When I saw your “Arabic qurtum” I thought Aha! When I was doing geological field work in India (eastern Maharashtra) fifty years ago, we walked through many safflower fields. I remember the local name as something like “khurdy”, which matches nicely.
Alas, Google Translate gives “kusum” in Hindi and “kusuma” in Marathi. Can someone give a explanation other than my fading memory?
@Hat -Fair play, actually. Then what about using ‘Flosculosae’? A quick perusal of google turned up a few results from the very early 19th century, and one from the 18th.

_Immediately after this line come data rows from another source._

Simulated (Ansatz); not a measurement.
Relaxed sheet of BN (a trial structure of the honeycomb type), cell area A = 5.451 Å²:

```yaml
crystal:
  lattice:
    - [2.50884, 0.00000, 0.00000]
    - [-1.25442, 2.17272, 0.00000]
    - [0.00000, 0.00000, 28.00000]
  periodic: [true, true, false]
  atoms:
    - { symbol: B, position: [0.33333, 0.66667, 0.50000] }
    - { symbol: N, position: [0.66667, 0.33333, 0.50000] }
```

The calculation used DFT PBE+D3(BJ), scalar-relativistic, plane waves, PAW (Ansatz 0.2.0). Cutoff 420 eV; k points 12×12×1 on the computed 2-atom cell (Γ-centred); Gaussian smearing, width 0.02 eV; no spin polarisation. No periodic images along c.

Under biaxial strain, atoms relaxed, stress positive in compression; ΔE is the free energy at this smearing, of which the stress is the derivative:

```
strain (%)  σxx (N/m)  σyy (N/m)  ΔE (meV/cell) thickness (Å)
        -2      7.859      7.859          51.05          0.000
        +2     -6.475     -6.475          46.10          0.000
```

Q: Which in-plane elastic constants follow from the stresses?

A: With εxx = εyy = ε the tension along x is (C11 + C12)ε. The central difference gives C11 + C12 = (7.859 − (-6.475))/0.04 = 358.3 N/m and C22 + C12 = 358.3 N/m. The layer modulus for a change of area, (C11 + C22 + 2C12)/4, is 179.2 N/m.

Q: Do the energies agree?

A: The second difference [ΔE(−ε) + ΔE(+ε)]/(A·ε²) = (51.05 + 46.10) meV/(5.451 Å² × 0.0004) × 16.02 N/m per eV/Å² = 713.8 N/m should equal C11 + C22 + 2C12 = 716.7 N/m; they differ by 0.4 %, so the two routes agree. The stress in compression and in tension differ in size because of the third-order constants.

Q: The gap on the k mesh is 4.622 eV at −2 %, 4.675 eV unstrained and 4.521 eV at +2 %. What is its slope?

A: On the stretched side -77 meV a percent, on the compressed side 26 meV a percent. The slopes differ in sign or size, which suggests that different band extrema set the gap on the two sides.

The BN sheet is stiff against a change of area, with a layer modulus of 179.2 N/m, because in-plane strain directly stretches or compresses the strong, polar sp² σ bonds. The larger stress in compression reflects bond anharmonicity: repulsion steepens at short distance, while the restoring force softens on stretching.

Sounds good — I’ll put it in!
@Dan Milton – I have no Marathi whatsoever, but I found ‘karḍī’ in Turner’s Comparative Dictionary of the Indo-Aryan Languages. It doesn’t suggest any Semitic borrowing, but gives Prakrit ‘karaḍa’ and Sanskrit ‘karaṭa’. The latter can be found in Monier Williams (page 255) amidst a raft of other definitions; surely we’re dealing with at least two distinct words here. Finally, Tulpule and Feldhaus’ Dictionary of Old Marathi gives ‘karaḍī f. [K. karadakāï]’, with an etymology from Kannada, but I can’t seem to find any mention of the word beyond this. It seems the usual word for ‘safflower’ in Kannada is ‘kusubi’, if wiktionary is to be trusted.